Beto O’Rourke announces he’s running for president
The newest entrant in the 2020 race will launch his South Carolina campaign by visiting sites with special relevance to the state’s African-American community.
Beto O’Rourke will kick off his South Carolina swing Friday with a visit to the site of Rock Hill’s historic Friendship Nine lunch counter sit-in in 1961, the campaign announced Wednesday.
Later in the day, O’Rourke will visit S.C. State University in Orangeburg. The school is the state’s largest historically black university and the alma mater of U.S. Rep. Jim Clyburn, D-Columbia, the House majority whip and South Carolina’s most prominent Democrat.
The itinerary indicates that O’Rourke hopes to reach African-American voters, who made up 61 percent of Democratic primary voters in the 2016 presidential race.
But the highlight of O’Rourke’s visit will likely be his appearance the Russell House student union at the University of South Carolina in Columbia. O’Rourke will have a meet-and-greet with student Democrats at 11:15 a.m. before he speaks from the Russell House patio.
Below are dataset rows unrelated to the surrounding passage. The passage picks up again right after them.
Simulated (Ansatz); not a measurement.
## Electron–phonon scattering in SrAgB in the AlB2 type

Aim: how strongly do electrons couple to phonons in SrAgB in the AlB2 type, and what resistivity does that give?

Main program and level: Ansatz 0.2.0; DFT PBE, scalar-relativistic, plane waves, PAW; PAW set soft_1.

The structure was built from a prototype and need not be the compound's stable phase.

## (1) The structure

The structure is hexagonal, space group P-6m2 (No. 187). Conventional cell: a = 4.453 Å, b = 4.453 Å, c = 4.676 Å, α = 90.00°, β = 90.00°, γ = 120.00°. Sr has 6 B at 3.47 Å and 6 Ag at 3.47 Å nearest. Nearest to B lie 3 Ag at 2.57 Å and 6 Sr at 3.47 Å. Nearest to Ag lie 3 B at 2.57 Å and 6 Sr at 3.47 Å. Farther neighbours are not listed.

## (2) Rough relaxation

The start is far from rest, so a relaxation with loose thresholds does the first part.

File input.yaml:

O’Rourke is the latest entrant in an increasingly crowded Democratic field for the 2020 nomination. A former congressman, O’Rourke narrowly lost to U.S. Sen. Ted Cruz, R-Texas, in last year’s midterm Senate race, but gained national buzz for the attempt in a deeply red state.
The candidate will kick off his South Carolina swing Friday morning with a visit to Rock Hill, where he will tour the Friendship Nine site with Rock Hill Mayor John Gettys before meeting voters at Amelie’s Cafe at 8:10 a.m. In Columbia, O’Rourke is expected to tour Main Street with Mayor Steve Benjamin ahead of his Russell House appearance.
Later Friday, O’Rourke heads to Orangeburg, where he will meet with students at S.C. State University in the student center plaza starting at 2:25 p.m. He will finish the day with a meet-and-greet at Tradesman Brewing Company in Charleston at 5:30 p.m.
On Saturday, O’Rourke will speak with Lowcountry Students for Political Action prior to a March For Our Lives calling for gun reform in Charleston.